US seeks to ‘de-risk’ its relationship with China, national security adviser says

  • Jake Sullivan uses same language as EU leader Ursula von der Leyen, in a bid to more closely align Washington and Brussels approaches to Beijing
  • Meanwhile, US intel chiefs do not believe a conflict with the PRC is either imminent or inevitable’ and seek to ensure ‘no miscalculation’
US President Joe Biden seeks a “de-risking” but not decoupling with China to forge a new consensus for the international economic order, National Security Adviser Jake Sullivan said on Thursday, in remarks reflecting a bid to align the US more closely with the European Union on China.

“We converged with key European leaders in saying we are for de-risking, not for decoupling,” he said during a speech at the Brookings Institution in Washington.

“De-risking fundamentally means having resilient, effective supply chains and ensuring we cannot be subjected to the coercion of any other country,” Sullivan added.

European Commission President Ursula von der Leyen used the same language in a policy speech just weeks ago in Brussels, then travelled to Beijing with French President Emmanuel Macron to deliver that message directly to Chinese President Xi Jinping.
European Commission President Ursula von der Leyen stressed the “de-risking, not decoupling” theme in a policy speech on March 30. Photo: EPA-EFE
In her address, von der Leyen focused on the “de-risking” strategy – shorthand for weaning Europe off Chinese supplies of critical minerals and restricting trade in sensitive technologies – including artificial intelligence, microchips and quantum computing.

Such measures were to reduce the chance of intellectual property theft by Chinese companies and to avoid strengthening the Chinese military-industrial complex.

While not new among European leaders, the strategy was seen to show the difference, or at least nuance, in the approaches Brussels and Washington were taking towards Beijing.

With a rift widening on a range of issues while trade blacklists, export controls and investment reviews are increasing, investors and businesses across the world are concerned about a lasting split between the US and Chinese economies.

Sullivan said the Biden administration would continue its “tailored” restrictions on the most advanced semiconductor technology exports to China under the “small yard, high fence” strategy.

US firms in China are more worried about bilateral tensions: AmCham survey

Yet those measures were premised on protecting national security – and not meant to harm China, he added.

“They are not, as Beijing says, a technology blockade. They are not targeting emerging economies. They are focused on a narrow slice of technology and a small number of countries intent on challenging us militarily,” Sullivan said.

“We are not cutting off trade,” he said. “In fact, the United States continues to have a very substantial trade and investment relationship with China.”

To a degree, Sullivan was reiterating comments Biden himself has said about his policies not meant to hurt China. Also last week, US Treasury Secretary Janet Yellen also said the US did not seek to decouple from China, warning that a full untangling of the two economies would be “disastrous”.

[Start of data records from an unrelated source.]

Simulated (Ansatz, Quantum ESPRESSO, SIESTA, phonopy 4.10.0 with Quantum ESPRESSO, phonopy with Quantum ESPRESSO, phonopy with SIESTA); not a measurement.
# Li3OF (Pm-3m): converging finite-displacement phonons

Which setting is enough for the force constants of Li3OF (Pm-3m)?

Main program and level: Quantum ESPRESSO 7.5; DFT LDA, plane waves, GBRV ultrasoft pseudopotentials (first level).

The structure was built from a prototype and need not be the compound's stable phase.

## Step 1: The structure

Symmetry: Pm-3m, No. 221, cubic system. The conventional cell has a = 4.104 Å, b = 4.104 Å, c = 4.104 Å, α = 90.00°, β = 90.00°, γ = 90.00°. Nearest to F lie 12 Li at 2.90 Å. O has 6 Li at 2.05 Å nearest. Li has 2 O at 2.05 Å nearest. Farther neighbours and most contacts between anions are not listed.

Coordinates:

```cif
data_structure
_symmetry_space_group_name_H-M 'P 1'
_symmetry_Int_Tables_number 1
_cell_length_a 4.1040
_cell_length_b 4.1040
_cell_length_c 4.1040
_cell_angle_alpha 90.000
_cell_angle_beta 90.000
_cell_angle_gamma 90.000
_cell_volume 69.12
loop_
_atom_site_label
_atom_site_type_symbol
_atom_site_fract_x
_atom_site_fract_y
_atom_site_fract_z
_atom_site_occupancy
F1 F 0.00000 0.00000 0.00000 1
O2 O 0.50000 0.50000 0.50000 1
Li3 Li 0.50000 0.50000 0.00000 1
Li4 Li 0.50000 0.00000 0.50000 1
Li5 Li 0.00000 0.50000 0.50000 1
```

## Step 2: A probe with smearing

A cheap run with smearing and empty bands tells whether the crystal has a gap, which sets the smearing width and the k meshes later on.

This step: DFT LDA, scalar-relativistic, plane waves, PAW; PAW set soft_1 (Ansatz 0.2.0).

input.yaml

Still, Sullivan noted the difficulty in the approach. “How do you effectively de-risk without decoupling?” he asked. “There is no clear mathematical formula for that.”

Sullivan said the last few decades revealed cracks in the international economic order that the US led after World War II.

“This moment demands that we forge a new consensus,” he said.

He rejected the idea that a new “Washington consensus” is “America alone” or “America and the West to the exclusion of others”.

US-China decoupling ‘not a practicable goal’, trade chief Katherine Tai says

“This strategy will build a fairer, more durable international economic order for the benefit of ourselves and for people everywhere,” he declared.

Sullivan said the US domestic capacity was the starting point of the administration’s international economic strategy but that the US would work with its allies and partners to ensure they built capacity and resilience as well as inclusiveness.

Sullivan said the US was mobilising trillions of dollars in investment into emerging economies, and he pressed China on genuine relief to struggling countries.

“We share the view of many others that China now needs to step up as a constructive force in assisting debt-stressed countries,” he said.

US advisory panel signals support for screening investments in Chinese tech

Hours after Sullivan sought to redefine the contours of America’s economic face-off with China, US intel chiefs ruled out any inevitability of an all-out military war with the Asian powerhouse at a House Armed Services Committee hearing on Thursday.

“We do not believe that a conflict with the PRC is either imminent or inevitable,” said Ronald Moultrie, Undersecretary of Defence for Intelligence and Security. He testified that his department’s intelligence security efforts were focused on deterring China’s “regional aggression against Taiwan and its neighbours”.

While calling out China for cyberattack threats, global influence and disinformation campaigns, General Paul Nakasone, director of the National Security Agency, warned against any “miscalculation”.

Asked about assessments that China was seeking to be capable of invading Taiwan by 2027, Nakasone said the agency was investing a “tremendous amount of time” to ensure “no miscalculation” in understanding Beijing’s “capabilities and intents”.